The company believes that a good corporate governance structure would not only encourage value creation but also provide accountability and control systems commensurate with the risks involved.

The foundation of M/s. Abirami Financial services (India) Limited has been built on high standards of integrity, fair business practices, efficient, safe and trusted financial policies. The Board of directors had adopted a code of conduct (the Code) for the Directors and members of Senior Management of M/s. Abirami Financial services (India) Limited to further strengthen the business policies of the company with highest level of transparency, accountability and equity, in all facets of its operations and in all its interactions with its stakeholders including shareholders, the government, lenders and employees.

  1. The Directors and Members of Senior Management Act shall act honestly, in good faith and in the best interests of the company as a whole.

  2. The Directors and Members of Senior Management shall be independent in Judgment, use due care and diligence in performing their duties, in exercising their powers, and take all reasonable steps in regard to achieving the decisions of the Board of the company.

  3. The Directors/ Senior Management shall not allow personal interests to conflict with the interest of M/s. Abirami Financial Services (India) Limited.

  4. The Directors/Senior Management shall adhere to all applicable laws, rules and regulations both in letter and in spirit. They should extend full co-operation to regulatory authorities and disclose information as may be required.

  5. The Directors/Senior Management shall report/disclose annually their relationships with other entities.

  6. The Directors/Senior Management shall not make any promises or commitments that the company does not intend or would not be able to honour. They shall not engage directly or indirectly in any act, dealings or conduct likely to bring discredit to the company.

  7. The Directors/Senior Management shall as far as practicable protect the company’s assets from loss, damage, misuse or theft and ensure that the assets are used only for business purposes and other purposes specifically approved by the Management and must never be used for unauthorized purposes.

  8. The Directors/Senior Management shall ensure that all confidential information available to them by virtue of the office they hold is never directly or indirectly released to any person or entity/ or made public or otherwise to any media unless specifically authorized.

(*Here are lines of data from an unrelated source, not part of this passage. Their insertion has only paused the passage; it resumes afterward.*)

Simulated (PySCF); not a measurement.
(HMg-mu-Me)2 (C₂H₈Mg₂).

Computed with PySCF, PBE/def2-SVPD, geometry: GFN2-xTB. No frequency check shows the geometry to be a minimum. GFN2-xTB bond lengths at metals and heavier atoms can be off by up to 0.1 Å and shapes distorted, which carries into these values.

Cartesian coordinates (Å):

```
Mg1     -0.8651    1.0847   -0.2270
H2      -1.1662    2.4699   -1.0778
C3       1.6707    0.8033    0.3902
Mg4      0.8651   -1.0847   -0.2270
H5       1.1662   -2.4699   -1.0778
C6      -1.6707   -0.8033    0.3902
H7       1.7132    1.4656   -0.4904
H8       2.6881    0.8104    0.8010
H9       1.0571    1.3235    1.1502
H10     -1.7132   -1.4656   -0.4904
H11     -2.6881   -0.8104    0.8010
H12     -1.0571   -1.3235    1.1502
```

  9. The Directors/Senior Management shall not accept, receive directly or indirectly any donation, remuneration, and illegal payments for any business favours or decision for the conduct of business.

Having regard to the business practices, or the legal and regulatory framework applicable, the Board will review, revise or update the Code of Conduct, as it deems appropriate. Any change or amendment to the Code shall be made only with the approval of the Board.

Every Director and Member of Senior Management of the Company will be required to certify compliance with the Code within 15 days of the close of the financial year of the company.